Anthony Goerzen, the Sobey Professor of International Business at the Smith School of Business at Queen’s University in Kingston, Ont., said McDonald’s is recognizably skilled at finding the right place to put its restaurants so customers visit frequently.

He said he believes some McDonald’s executives would actually view real estate as their main business, with hamburgers being “a byproduct.”

“To escalate the delivery piece would suggest that food is becoming more important in their business model,” he said via email.

“The challenge is to find these new locations that are friendlier to pick-up/delivery drivers given that any change to an established, successful strategy puts the firm back on the steeper part of the learning curve.”

A man with short brownish-grey hair wears a blue shirt and a navy blazer as he stands in front of a McDonald's restaurant.
McDonald’s president and CEO Chris Kempczinski is shown outside McDonald’s headquarters in Chicago in May 2021. The coming changes will see new restaurants equipped with dedicated pickup areas for delivery drivers, he said. (Jean Marc-Giboux/The Associated Press for McDonald’s)

Yet McDonald’s president and CEO Chris Kempczinski has signalled that the company is thinking of both dine-in and delivery-minded customers with the coming changes, which he said will also see new restaurants equipped with dedicated pickup areas for delivery drivers.

“Not everybody wants delivery every single meal. Sometimes they want to go to the restaurant with their family,” Kempczinski told The Associated Press in an interview.

The CEO said he’s not concerned about cannibalizing sales from existing McDonald’s locations. In the U.S., he said, population shifts have left many parts of the country underserved. McDonald’s also wants to prevent competitors from snatching up good real estate, he said.

More technology

In announcing its expansion plans, McDonald’s also pointed to a “strategic partnership” it has established with Google, to apply various types of hardware and technology — including AI — to its business operations.

The University of Toronto’s Verma said the company’s embrace of technology will affect how many people it employs, how it operates its restaurants and the delivery side of its business.

A man with grey hair and a grey beard wears a blue and yellow shirt.
Anil Verma, a professor emeritus at the University of Toronto’s Rotman School of Management, said finding enough people to serve Canadian customers likely won’t be an issue for the fast-food giant, especially in the near term. (Submitted by Anil Verma)
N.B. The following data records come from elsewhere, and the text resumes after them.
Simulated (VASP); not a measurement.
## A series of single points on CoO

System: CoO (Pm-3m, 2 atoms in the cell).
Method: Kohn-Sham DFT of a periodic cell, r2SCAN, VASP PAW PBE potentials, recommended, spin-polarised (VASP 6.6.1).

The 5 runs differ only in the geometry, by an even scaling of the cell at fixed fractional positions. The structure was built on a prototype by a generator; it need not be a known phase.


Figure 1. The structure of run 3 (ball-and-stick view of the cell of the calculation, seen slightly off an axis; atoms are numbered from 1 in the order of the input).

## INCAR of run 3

Verma predicts automation and technology will mean a need for fewer workers at restaurants than is the case today — and that could limit the impact of labour costs, even if wages go up.

Within the broader labour market, Verma said, “we are on the cusp of a transformational change that we only see once in a generation,” whereby the impact of new technology will have a “huge impact” on how business gets done — including in the fast food industry.